The model coefficients are estimated contrasts based on how the data frame generates contrasts in the factor levels for density. Take a look at this:
fit <- glm(events ~ as.factor(density), df, family = poisson)
model.matrix(fit)
To see how these contrasts are estimated, store the GLM as an object in the workspace. The intercept in this case is now the average log rate when density
is equal to 1 (which is the log of 1, i.e. close to 0). Each of the parameters, such as the first, which is labeled as.factor(density)2
is the log relative rate comparing events when density is equal to 2 versus density equal to 1.
Each of these model parameters has a known limiting asymptotic distribution due to the central limit theorem. The theory on this is well understood, but a bit advanced. Consult McCullagh & Nelder, "Generalized Linear Models" for a statement of the result. Basically, as with linear regression, the natural parameters in the generalized linear models converge to a normal distribution under replications of the study. Thus, we can calculate the limiting distribution under the null hypothesis and calculate the probability of observing model coefficients as inconsistent or more inconsistent than what was experimentally obtained. This is very similar to the usual interpretation of a $p$-value as obtained from OLS model parameters, or simple Pearson tests of contingency tables, or the t-test.

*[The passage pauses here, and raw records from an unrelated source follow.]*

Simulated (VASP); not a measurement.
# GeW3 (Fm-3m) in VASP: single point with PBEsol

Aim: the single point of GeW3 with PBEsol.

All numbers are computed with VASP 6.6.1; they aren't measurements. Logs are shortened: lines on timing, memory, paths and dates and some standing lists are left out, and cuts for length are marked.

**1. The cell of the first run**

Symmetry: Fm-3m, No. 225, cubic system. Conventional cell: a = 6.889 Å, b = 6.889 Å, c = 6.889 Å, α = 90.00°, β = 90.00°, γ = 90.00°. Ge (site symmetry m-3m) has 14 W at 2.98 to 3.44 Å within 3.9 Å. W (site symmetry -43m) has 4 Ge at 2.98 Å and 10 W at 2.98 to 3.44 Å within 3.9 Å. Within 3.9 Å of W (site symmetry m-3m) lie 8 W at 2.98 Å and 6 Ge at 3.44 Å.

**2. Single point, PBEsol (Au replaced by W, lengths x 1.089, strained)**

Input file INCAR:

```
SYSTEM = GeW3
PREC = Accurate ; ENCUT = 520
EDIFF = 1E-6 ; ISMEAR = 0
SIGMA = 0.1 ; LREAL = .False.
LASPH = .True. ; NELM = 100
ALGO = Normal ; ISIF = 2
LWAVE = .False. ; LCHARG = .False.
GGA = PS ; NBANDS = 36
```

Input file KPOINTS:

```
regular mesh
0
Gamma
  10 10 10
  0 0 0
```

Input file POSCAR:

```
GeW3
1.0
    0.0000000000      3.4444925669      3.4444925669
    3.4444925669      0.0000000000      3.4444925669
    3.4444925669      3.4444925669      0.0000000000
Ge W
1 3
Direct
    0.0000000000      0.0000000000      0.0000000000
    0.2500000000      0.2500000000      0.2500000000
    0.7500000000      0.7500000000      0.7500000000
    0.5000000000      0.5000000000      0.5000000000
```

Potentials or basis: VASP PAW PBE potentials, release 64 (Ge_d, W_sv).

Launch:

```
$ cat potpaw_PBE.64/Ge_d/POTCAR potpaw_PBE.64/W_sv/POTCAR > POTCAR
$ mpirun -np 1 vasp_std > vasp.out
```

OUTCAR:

Note that, had you removed the as.factor
coding of density
, you would have estimated an averaged log relative rate comparing values of density
differing by 1 unit, and the intercept would have been the interpolated to be the log event rate when density=0
, which may or may not be a useless quantity. The log relative rates in the data you generated are not constant, so the model effects would represent an "averaged effect".
For instance:
## the actual relative rates comparing subsequent density values
relRates <- exp(diff(log(1:5))
modelFit <- glm(events ~ density, data=df, family=poisson)
## model based relative rate, weighted by random data
exp(coef(modelFit))[2]
## the approximate average log relative rate, converted to relative rate
exp(mean(log(relRates))